Accounting job shifts could hit firms' sale prices

Accounting job shifts could hit firms' sale prices

One business broker has found the shifting nature of accounting roles from full-time and structured to casual or contract-based is having an impact on the succession planning of Australian firms. 

Several recruiters have told Accountants Daily that temporary contracts and working arrangements are on the rise in accounting, and likely to keep increasing. Connect Financial Service Brokers (Connect) CEO Paul Tynan sees this as one of the key challenges facing accounting firms who are looking to maximise their sale prices, and are initiating a succession plan.

"Wage earner incomes are flat and employment headline numbers are coming down – whilst casual employment has seen tremendous growth resulting in an increase in underemployment,” he said.

Further, Mr Tynan is continuing to find that the integration of technology into a firm looking to sell is a key driver of sale price, and increasingly, so is whether a firm is open to or set up for outsourcing, which can often be a cost-cutting and efficiency benefit for new owners.

“Outsourcing or contracting out business tasks, has the ability to provide efficiencies, best practice service and profitability as well as allowing organisations to keep pace with this new technological business environment and rapidly changing consumer expectations and demands,” he said.

My Tynan added that the scepticism that once existed within accounting firms in relation to outsourcing is not what it used to be, particularly with newer generations.

“In fact the opposite is true with outsourcing actually creating capacity within a business so that resources and employees can focus on value-adding/client-focused activities rather than non-income generating administrative tasks.”

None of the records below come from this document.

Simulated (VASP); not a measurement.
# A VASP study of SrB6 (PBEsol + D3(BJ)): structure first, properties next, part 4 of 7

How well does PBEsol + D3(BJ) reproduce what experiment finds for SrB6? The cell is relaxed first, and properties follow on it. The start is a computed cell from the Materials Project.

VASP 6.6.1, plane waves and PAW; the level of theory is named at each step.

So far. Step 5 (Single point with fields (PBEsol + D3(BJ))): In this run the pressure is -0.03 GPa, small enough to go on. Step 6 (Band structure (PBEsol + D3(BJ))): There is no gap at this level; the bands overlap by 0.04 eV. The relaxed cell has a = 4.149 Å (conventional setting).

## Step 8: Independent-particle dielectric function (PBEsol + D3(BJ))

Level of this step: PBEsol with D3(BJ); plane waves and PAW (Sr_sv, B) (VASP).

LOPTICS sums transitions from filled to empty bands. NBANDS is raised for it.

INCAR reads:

Outsourcing is a topic of interest across the accounting profession at present, with the Tax Practitioners Board recently releasing a practice note to assist registered tax practitioners in understanding their obligations under the Code of Professional Conduct in relation to the use of outsourcing and offshoring.

The Outsourced Accountant CEO Nick Sinclair recently said he believes that the introduction of such a practice note indicates an increase in accountants engaging in offshoring and outsourcing processes.

“The fact there is a draft code from the tax practitioners shows it is becoming common in the industry. Data from webinars indicates that over 80 per cent of firms are outsourcing/offshoring or contemplating it,” Mr Sinclair said.